Community engagement and online literacy empower girls and women in Pakistan

04 September 2017

A Pakistani literacy programme with an online platform for women and out-of-school girls has been awarded the 2017 UNESCO Confucius Prize for Literacy.

The Citizens Foundation, a literacy programme with an online platform for women and out-of-school girls in Pakistan, has been awarded the 2017 UNESCO Confucius Prize for Literacy.

The Citizens Foundation was created in 1995 by a group of citizens concerned about the poor state of education in Pakistan. It has since generated positive social change in the country by building and managing schools. Today, the foundation runs 1,441 school units in over 100 of the poorest slums and villages across Pakistan. The community runs 85 % of the foundation’s literacy centres.

“The inspiration for starting an adult literacy programme emerged from the gap in home-school communication as mothers could not read or write, and teachers had no way of reliably communicating with parents,” said Amna Waheed Khalid, the Executive Advisor at The Citizens Foundation.

The programme offers a chance for acquiring literacy, numeracy and basic life skills to help learners become independent and manage everyday tasks related to household management, budgeting and reading and writing. In 2016, the programme enrolled 14,020 girls and women with a completion rate of 77 %.

The benefits of online presence and community engagement for literacy

By going digital, the programme has been able to reach new and wider learner groups through its ‘Aagahi Online’ platform. The management and monitoring has become easier by tracking location, recruiting staff and providing enrolment details of the literacy centres.

The digital platforms open up new possibilities for literacy learning, but the community engagement is as important to advance literacy. “Literacy course materials can be provided at all private schools, they are ready to be downloaded through the website or ordered online,” said Ms Waheed Khalid “If each literate person over the age of 15 years were to teach only one other illiterate person, we would eradicate illiteracy in less than a year.”

An ‘Aagahi’ student, Gul Bano, who mobilized other women and girls in her community to enrol and whose daughter is now a teacher at one of the schools of The Citizens Foundation, stressed on the importance of literacy teaching and learning.

“Everyone feels the need and the will to be literate, but only a few get this opportunity,” he said. “The challenges are the lack of schools, poverty, and social taboos on girls’ education. I think that teaching someone to be literate is a greater service to humanity.”

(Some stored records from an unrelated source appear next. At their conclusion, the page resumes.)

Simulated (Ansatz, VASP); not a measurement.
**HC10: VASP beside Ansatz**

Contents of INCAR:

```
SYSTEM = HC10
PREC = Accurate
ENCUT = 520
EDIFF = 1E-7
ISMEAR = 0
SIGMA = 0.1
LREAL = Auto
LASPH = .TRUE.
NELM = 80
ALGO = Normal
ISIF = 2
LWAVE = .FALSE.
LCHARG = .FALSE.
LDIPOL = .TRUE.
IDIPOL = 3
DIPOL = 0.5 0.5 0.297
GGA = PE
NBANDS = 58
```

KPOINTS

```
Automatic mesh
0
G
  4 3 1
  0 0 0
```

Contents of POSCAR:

 In terms of the benefits of winning the Prize award and the future of the literacy programme, Ms Waheed Khalid enthusiastically said:

“We have already gotten calls from the Ministry of Education in the Government of Pakistan, wanting to learn more about our literacy programme! The global recognition of our project is such a wonderful and unique opportunity for us to mobilise national and international support for eradicating illiteracy in Pakistan. We plan to use the prize money to help us scale further while focusing on cost efficiencies through digitization of training content and better inventory management.”

This year’s UNESCO International Literacy Prizes will be awarded to laureates from Canada, Colombia, Jordan, Pakistan and South Africa on the occasion of International Literacy Day, celebrated on 8 September. The award ceremony will be organized at UNESCO Headquarters and will be part of the global event. This year’s Literacy Prizes will focus on Literacy in a digital world.